Shakespeare: It's all there on the page

Wednesday, 28 October 2015 00:00

matt maltby

Written by 2014 graduate Matthew Maltby 

"Just try reading it as it's written. All the sounds are there."

I chew Hotspur's lines around my mouth, this time ignoring how I think the words should sound, but taking each syllable from the strangely spelt First Folio copy in front of me. Slowly, an accent starts to take hold – not quite Durham, not quite Cumbria, but something in between, something quite strange. And suddenly, for the first time, Hotspur seems real and apparent to me – eccentric, isolated, unusual, bold, a little rough, distinctly not from a southern court, his own man through and through.

"Wow. So, I should try it with a Durham accent?"

"No. Just do what you just did. Shakespeare's given you a person, not a type. It's all there on the page."

The classical text training at DSL is second to none. I've spent much of my first year since leaving working with Shakespeare – either with The Reversed Shakespeare Company, which I set up with two graduates from Bristol Old Vic, or the acclaimed Factory Theatre, whom I've recently been lucky enough to join – and nowhere have I seen actors more passionate, technically accomplished and full of what Chris Pickles would call 'bravura with the text' than those with whom I left DSL.

Chris teaches a lot of verse work himself, largely following John Barton's methodology. Central to this is the idea of Shakespeare as director – he's giving you clues every step of the way, just as he gave them to his original actors because they wouldn't have the luxury of rehearsal.

That feels like it's designed to release the actor's ego; Barton (and Pickles) both ask you to ride the text, to find its rhythms and sounds without imposing ideas or plans on them, and this seems to be central to much of DSL's core message. Perhaps it's why we create such good ensemble actors – actors who are happy to give up some of their own control and see where spontaneity and the text can take them. Actors who are happy to be surprised.

Chris challenges us to be forensic detectives, mining the text for every last detail – why is that line-break there, why that change in rhythm, why 'thee' and not 'you'? He'll help you find clues you never knew existed – 'suit the action to the word' and you'll find that Shakespeare's actually telling you to stand next to three soldiers, pat them on the bellies, display a scar on your left arm and sit down at the end. Sitting with a piece of Shakespearean text and applying Chris' techniques to it gives you the gift of a secret conversation with a long-dead genius, who's always happy to help.

Our year (2012-2014) fell very deeply in love with this new Shakespeare. It started with 'Shakespeare Unseens' an exercise that mimics 16th century practice. We're each assigned our character, but have only our own lines and our cues, with no idea who's playing our scene partner, or what they're going to be saying, until they're up on stage playing the scene with us. Never have you seen actors listening harder or using the text better – because there's no room to impose ideas or show off.

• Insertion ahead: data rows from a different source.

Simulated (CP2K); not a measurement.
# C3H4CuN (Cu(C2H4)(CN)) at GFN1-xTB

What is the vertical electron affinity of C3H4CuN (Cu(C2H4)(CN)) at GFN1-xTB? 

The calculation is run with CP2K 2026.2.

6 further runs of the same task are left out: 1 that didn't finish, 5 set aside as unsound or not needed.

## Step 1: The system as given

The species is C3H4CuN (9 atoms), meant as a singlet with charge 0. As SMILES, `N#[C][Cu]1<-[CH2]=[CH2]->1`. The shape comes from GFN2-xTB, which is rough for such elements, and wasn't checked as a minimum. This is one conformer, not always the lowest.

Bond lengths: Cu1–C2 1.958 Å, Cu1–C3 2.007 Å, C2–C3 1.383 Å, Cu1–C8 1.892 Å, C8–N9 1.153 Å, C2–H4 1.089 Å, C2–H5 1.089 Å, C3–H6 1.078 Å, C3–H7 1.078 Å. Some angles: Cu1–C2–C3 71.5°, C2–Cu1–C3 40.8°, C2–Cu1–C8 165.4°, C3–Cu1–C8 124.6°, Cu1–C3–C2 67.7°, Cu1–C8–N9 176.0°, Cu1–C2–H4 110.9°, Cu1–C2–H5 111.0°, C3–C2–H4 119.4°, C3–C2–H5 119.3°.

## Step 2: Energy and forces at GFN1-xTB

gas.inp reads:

We enjoyed this terrifying experience so much that we did it again a year later in our own time, assisted by Chris – and the freedom that we'd all found after training created a crackle of energy and creativity that comes only when you take risks and throw your ego out the door.

It's the same freedom that created three of the most unusual and different versions of Leontes you could wish for in our Winter's Tale, and that meant when we auditioned new actors for The Reversed Shakespeare Company, in a room filled with graduates from Guildhall, LAMDA, Bristol, Central and Drama Centre, the people who stood out time and again, and now form the backbone of the company, are almost all from DSL.

All of us come to Shakespeare with different assumptions, and different ideas of how he should be played; DSL asks you to put those aside and just see how the Barton/Pickles combination works for you. It's terrifying because you're giving up so much control – the difference between putting on a Durham accent and just making each of the weird individual sounds that Shakespeare's given you is enormous – but making yourself a vessel for the text and your own spontaneity is easily the most exciting way to do it.

It's no coincidence that our year's gone on to work with Shakespeare a lot over the last twelve months; for many of us, it's our point of difference, the area in which we really excel, because DSL gave us the best teaching that a drama school could. More importantly, the school infused in all of us a deep love and understanding of the text – in people who had always hated Shakespeare, in people who had thought they'd never understand him, the school grew a real passion for his work.

Olivia Vinall wrote a few years ago that she still gets out Chris Pickles' sheets every time she starts work on a new piece of classical text; she has that in common with everyone I know who left DSL. When you see a DSL actor playing consecutive leads in Shakespeare shows at the National, matching Simon Russell Beale, Rory Kinnear and Adrian Lester moment-for-moment, line-for-line, you know the school's doing something right.